Every business owner dreams of growth, but how do you ensure that growth is sustainable and profitable? The answer lies in understanding one of the most critical marketing performance indicators (MPIs): your nCAC, or net Cost to Acquire a Customer. This isn’t just a number; it’s your guiding light, determining how much you can truly afford to spend to bring a new customer through your doors, whether through paid media, content marketing, or SEO.
As the saying goes, “He or she who is most willing and able to pay more to acquire a customer wins”. But to know how much you can pay, you need a precise calculation. While there are three fundamental ways to grow a business: getting new customers, getting them to buy more when they’re buying, and getting them to buy more often, acquiring new customers is often the most challenging. That’s where the 5-step formula comes in.
Let’s break down this crucial calculation using an example of a $10 million beauty and wellness e-commerce company.
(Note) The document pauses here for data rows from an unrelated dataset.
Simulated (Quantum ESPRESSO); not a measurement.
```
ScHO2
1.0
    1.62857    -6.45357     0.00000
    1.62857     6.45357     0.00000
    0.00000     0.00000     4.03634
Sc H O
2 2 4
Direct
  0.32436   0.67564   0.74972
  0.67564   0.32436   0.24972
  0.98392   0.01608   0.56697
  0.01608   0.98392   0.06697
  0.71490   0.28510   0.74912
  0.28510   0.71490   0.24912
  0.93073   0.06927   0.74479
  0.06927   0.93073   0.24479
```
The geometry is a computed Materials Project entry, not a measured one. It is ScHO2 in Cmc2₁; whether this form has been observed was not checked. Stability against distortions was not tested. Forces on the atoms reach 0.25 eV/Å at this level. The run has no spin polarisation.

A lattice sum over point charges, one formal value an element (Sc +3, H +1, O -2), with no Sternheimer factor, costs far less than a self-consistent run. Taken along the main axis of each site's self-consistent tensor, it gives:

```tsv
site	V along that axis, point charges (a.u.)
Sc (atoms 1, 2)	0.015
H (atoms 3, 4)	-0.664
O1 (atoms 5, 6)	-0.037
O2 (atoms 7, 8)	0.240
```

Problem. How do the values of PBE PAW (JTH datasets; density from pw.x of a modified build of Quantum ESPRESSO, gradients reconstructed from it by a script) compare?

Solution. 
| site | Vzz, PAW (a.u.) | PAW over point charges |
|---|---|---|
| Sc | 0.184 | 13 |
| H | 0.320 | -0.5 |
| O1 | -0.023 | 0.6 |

Step 1: Determine Your Customer Lifetime Value (CLTV/LTV)
The first step is to figure out how much a customer is worth to your business over a specific “Y” time period. This period can vary greatly depending on your industry and product. For instance, a supplement company might look at a 6-month or 12-month period, while a baseball glove manufacturer might need a 2-year look-back, as purchases are less frequent.
For our beauty and wellness example, after analysing their Shopify data over 12 months, they identified 20,000 unique customers for their $10 million in revenue.
Calculation: $10,000,000 (Revenue) / 20,000 (Unique Customers) = $500 CLTV.
Pro Tip: For Shopify store owners, the “Buy The Numbers” app can greatly assist in calculating CLTV and other metrics. There’s even a hack to use its 30-day free trial for initial calculations.
Step 2: Subtract Chargebacks and Refunds
Not every sale is final. Customers will return items for various reasons, and these chargebacks and refunds directly impact your customer’s actual value. This percentage can also serve as a “canary in the coal mine,” signalling potential issues with your product, shopping cart, or customer satisfaction if it’s too high.
Industry standards for chargeback and refund rates typically range between 5% and 10%. Our example beauty company boasts a healthy 5% rate.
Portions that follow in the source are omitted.